The funny thing about paradigm shifts is that they rarely take place in the physical world. They are, instead, a change in the perception of that world, an unblocking of the collective mind, or drawing into the focus of the vision that allows people to see for the first time, with crystal clarity, something that already exists. It is not the world that moves with such shifts, it is the soul that is shaken to its very core.
The last two days at the San Sebastian film festival have shaken me. They have clarified something that I have long suspected but been unable to put to words. I had to see it, on a big screen, and with a theatre full of other witnesses. Now that I have, it seems ridiculous that I wasn’t able to see it before. What I witnessed was the indelible proof that one of the great myths of modern surfing – the supposed performance gap between male and female surfers – is false; there is go gap, perhaps never was. It is we who have been mistaken, who have warped the notion of what constitutes “good surfing” into a series of images designed to look good on t-shirts and magazine spreads. Being wrong never felt so exciting.
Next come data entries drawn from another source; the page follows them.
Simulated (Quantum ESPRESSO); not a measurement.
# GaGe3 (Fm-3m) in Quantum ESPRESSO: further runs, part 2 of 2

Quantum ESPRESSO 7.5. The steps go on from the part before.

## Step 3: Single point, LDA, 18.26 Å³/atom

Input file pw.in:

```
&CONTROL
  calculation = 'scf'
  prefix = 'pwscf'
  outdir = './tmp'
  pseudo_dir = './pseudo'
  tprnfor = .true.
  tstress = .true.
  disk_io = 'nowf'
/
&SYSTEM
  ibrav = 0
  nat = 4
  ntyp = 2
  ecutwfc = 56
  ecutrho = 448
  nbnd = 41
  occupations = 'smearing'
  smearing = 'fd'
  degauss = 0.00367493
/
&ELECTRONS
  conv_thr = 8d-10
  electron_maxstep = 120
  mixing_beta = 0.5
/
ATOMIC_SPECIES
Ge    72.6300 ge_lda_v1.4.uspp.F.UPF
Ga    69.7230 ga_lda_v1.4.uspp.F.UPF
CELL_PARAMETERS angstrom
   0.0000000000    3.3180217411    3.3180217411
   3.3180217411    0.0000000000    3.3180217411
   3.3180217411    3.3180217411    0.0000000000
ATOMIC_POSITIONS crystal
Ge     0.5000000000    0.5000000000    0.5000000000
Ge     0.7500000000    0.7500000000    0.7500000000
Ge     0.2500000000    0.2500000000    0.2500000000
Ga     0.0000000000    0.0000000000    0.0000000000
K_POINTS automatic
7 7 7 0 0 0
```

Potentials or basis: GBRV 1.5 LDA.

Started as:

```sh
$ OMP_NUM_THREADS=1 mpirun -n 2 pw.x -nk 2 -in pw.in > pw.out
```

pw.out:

It took two films and two women to convince me. The first was Jason Baffa’s jaunt through Italy, Bella Vita, the second was Andrew Kidman’s tribute to Morning of the Earth, Spirit of Akasha. Neither is a “women’s surf film,” but both directors did something unexpected: In the core of their films they slipped in female surfers whose performances prove, in a way that is simultaneously elegant and undeniable, that they can surf with a style and verve as yet unattained by their male counterparts.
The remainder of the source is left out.